A routine subpoena from the Equal Employment Opportunity Commission to an employer might include items that read something like this:

  1. Identify and describe your relevant policies and practices;
  2. Produce those policy and practice documents;
  3. Compile and send us a list of all the people affected adversely by these policies and practices, with their contact and demographic information and the dates of those adverse actions;
  4. Produce the HR records reflecting those adverse actions.

Items 2 and 4 seek documents; items 1 and 3 seek information which may be derived, at least in part, from requested documents. When subpoena respondents object to 2 and 4, the EEOC typically asserts that Congress authorized the Commission to subpoena any evidence that may shed light on the matters under investigation, and that the respondent has not shown undue burden. Often enough, that has assuaged judicial curiosity.

But items 1 and 3 seek information, not documents, and they are better described as interrogatories. Where in the statutory text or legislative history does the EEOC find congressional authorization to embed interrogatories in its administrative subpoenas? The appellate opinion most often cited for this proposition curtly answered that the EEOC may subpoena “any evidence” because Title VII borrowed the NLRB’s subpoena power, which extends to “any evidence.” Is that the best reading of statutory text? The U.S. Supreme Court has not answered this question, but the answer must be “No.”
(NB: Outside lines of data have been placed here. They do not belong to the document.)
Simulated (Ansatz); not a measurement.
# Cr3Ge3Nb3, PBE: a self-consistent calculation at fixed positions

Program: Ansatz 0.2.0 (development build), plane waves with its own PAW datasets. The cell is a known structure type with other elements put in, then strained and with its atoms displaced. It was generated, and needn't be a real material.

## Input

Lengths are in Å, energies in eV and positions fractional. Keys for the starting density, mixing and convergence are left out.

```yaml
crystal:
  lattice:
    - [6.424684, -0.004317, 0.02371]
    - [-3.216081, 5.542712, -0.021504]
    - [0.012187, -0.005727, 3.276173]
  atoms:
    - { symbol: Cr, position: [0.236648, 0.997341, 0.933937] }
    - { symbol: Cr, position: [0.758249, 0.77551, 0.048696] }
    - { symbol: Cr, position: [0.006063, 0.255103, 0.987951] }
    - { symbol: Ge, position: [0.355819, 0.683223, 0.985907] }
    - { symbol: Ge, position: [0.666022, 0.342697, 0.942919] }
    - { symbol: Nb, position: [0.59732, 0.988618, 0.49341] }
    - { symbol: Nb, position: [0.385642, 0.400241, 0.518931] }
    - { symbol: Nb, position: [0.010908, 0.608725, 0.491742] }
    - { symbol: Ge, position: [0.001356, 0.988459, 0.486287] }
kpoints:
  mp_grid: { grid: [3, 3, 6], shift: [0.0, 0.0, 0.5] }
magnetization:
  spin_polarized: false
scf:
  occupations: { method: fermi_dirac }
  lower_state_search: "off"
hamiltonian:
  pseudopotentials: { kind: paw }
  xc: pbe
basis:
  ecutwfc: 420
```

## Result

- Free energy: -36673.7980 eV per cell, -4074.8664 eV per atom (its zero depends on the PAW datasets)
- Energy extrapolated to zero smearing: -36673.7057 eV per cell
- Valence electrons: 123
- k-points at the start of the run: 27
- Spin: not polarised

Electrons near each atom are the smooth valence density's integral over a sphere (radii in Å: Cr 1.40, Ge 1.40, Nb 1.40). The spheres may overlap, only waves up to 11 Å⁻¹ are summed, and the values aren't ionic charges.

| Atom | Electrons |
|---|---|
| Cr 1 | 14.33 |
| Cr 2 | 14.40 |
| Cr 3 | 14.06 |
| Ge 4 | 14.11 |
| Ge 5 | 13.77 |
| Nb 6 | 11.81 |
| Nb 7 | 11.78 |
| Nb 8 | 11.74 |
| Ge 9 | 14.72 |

The 1935 National Labor Relations Act, also called the “Wagner Act” after its Senate champion, solved several problems for the Labor Board that had been created by the National Industrial Recovery Act, including the lack of subpoena power. Originally, the Board, through DOJ, had to petition federal courts to subpoena documents and witnesses for Board hearings. Introducing his bill (S. 1958) on February 21, 1935, Senator Wagner clearly stated the purpose of Section 13(1): “[S]ince the Board has no power to subpoena records or witnesses, its hearings are largely ex parte and its records so infirm that the Department of Justice is usually unable to act.” That statutory text, now codified at 29 U.S.C. § 161(1), reads:

(1) Documentary evidence; summoning witnesses and taking testimony

The Board, or its duly authorized agents or agencies, shall at all reasonable times have access to, for the purpose of examination, and the right to copy any evidence of any person being investigated or proceeded against that relates to any matter under investigation or in question. The Board, or any member thereof, shall upon application of any party to such proceedings, forthwith issue to such party subpoenas requiring the attendance and testimony of witnesses or the production of any evidence in such proceedings or investigation requested in such application. Within five days after the service of a subpoena on any person requiring the production of any evidence in his possession or under his control, such person may petition the Board to revoke, and the Board shall revoke, such subpoena if in its opinion the evidence whose production is required does not relate to any matter under investigation, or any matter in question in such proceedings, or if in its opinion such subpoena does not describe with sufficient particularity the evidence whose production is required. Any member of the Board, or any agent or agency designated by the Board for such purposes, may administer oaths and affirmations, examine witnesses, and receive evidence. Such attendance of witnesses and the production of such evidence may be required from any place in the United States or any Territory or possession thereof, at any designated place of hearing.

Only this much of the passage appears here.